Protecting Entertainment Ideas

A common problem for all ideas people in the “creative industries” is the dilemma of having to produce ideas for prospective clients at an early “pitching” stage. But needing to protect yourself from exploitation, without prejudicing the chance of getting the work, but ensuring that you are not giving away those ideas or expertise without being employed.

Copyright

Your idea has to come under copyright. Copyright is a property right which subsists only in original literary, dramatic, musical or artistic works, sound recordings, films, broadcasts and typography.

There is no copyright in an idea as such but there may be in the manner in which the idea is expressed, provided such expression is 'original' and provided it is recorded in writing or in some other permanent form such as film or electronic record.

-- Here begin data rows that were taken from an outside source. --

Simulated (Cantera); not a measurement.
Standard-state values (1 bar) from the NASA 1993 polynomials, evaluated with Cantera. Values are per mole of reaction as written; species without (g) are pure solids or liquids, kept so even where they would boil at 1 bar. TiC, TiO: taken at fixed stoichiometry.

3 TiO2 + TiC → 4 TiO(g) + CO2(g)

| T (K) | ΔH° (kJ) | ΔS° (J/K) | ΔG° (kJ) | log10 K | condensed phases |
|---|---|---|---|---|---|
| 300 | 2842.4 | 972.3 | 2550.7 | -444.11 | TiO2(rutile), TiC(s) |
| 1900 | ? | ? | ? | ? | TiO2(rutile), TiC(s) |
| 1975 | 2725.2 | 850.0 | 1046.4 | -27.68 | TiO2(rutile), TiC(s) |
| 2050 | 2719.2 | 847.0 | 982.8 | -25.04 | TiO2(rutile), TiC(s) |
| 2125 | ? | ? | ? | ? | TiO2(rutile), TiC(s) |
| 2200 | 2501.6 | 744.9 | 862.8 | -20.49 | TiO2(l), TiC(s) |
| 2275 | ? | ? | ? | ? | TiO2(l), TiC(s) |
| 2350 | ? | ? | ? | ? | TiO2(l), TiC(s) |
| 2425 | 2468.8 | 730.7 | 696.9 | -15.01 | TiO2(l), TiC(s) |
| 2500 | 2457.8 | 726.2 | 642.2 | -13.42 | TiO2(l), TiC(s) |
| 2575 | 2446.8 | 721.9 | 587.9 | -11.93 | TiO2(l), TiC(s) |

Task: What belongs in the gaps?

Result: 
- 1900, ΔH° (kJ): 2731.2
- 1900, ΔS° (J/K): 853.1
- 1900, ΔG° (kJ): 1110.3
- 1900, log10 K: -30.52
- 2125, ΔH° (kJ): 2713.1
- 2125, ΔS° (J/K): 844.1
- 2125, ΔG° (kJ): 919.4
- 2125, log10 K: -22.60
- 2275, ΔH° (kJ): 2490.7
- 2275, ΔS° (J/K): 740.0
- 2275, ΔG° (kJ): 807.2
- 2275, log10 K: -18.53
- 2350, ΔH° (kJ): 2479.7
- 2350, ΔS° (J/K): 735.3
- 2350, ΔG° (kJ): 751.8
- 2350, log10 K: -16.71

If you wish your ideas to have any chance of qualifying for copyright protection, you should put them down in writing and flesh them out into a 'project' in as much detail as you can muster, before disclosing them to your clients.
You will need to be able to prove the date of doing so, in case the other party concerned claims to have thought of the idea already and to have some prior treatment or other written record relating to the development of the idea concerned. The best way of dealing with this time factor is to deposit a copy of your treatment or other record with a solicitor or other professional or someone else of repute, whose evidence as to date of lodgement is likely to have credibility in case of dispute.

If the person or company decides to employ you remember that, if and when you are employed, the first owner of any copyright in material created by an employee in the course of his employment is the employer, subject to any agreement to the contrary.

Confidentiality Agreements

You can also protect yourself against adverse consequences of disclosure of ideas to a prospective client by having a confidentiality undertaking prior to any such disclosure. This can include non copyright ideas.

Any such undertaking should be expressed to be given on behalf of the corporate entity you are dealing with, or any affiliate thereof and any officers, employees or agents thereof. In order to be really effective and comprehensive, it is desirable to have any such undertaking drawn up by a lawyer but there are ranges of draft documents available.

Problems

The main problem is that the mere fact of asking for such a written, legalistic undertaking is likely to put the other party off to the extent of possibly being unwilling to proceed. So asking for it may be counterproductive, particularly if you are trying to obtain new business and do not have equality of bargaining power.

An alternative would be for you to get your lawyer to devise a simple form of verbal undertaking for you to request (depending upon the particular circumstances of your case) which may more easily be obtained, if requested in a tactful and amicable way.

In that case it would be desirable to take someone to the meeting who could subsequently give evidence about the undertaking agreement, if indeed you get the desired result.

If you are successful in getting a confidentiality undertaking, then any breach of it by misusing the information disclosed in confidence for the purpose concerned would be actionable. Confidentiality undertakings of this kind are commonly used in the case of proposed company mergers and acquisitions but they can apply also to this type of transaction.

Caution

It is never wise to give too much away about your ideas 'at the initial discussion stages'. It is prudent to disclose just enough to whet the appetite, as it were, of the other party, sufficiently to make him want to know more, at which point you can introduce the requirement of a formal contract of employment or engagement, before developing your ideas further.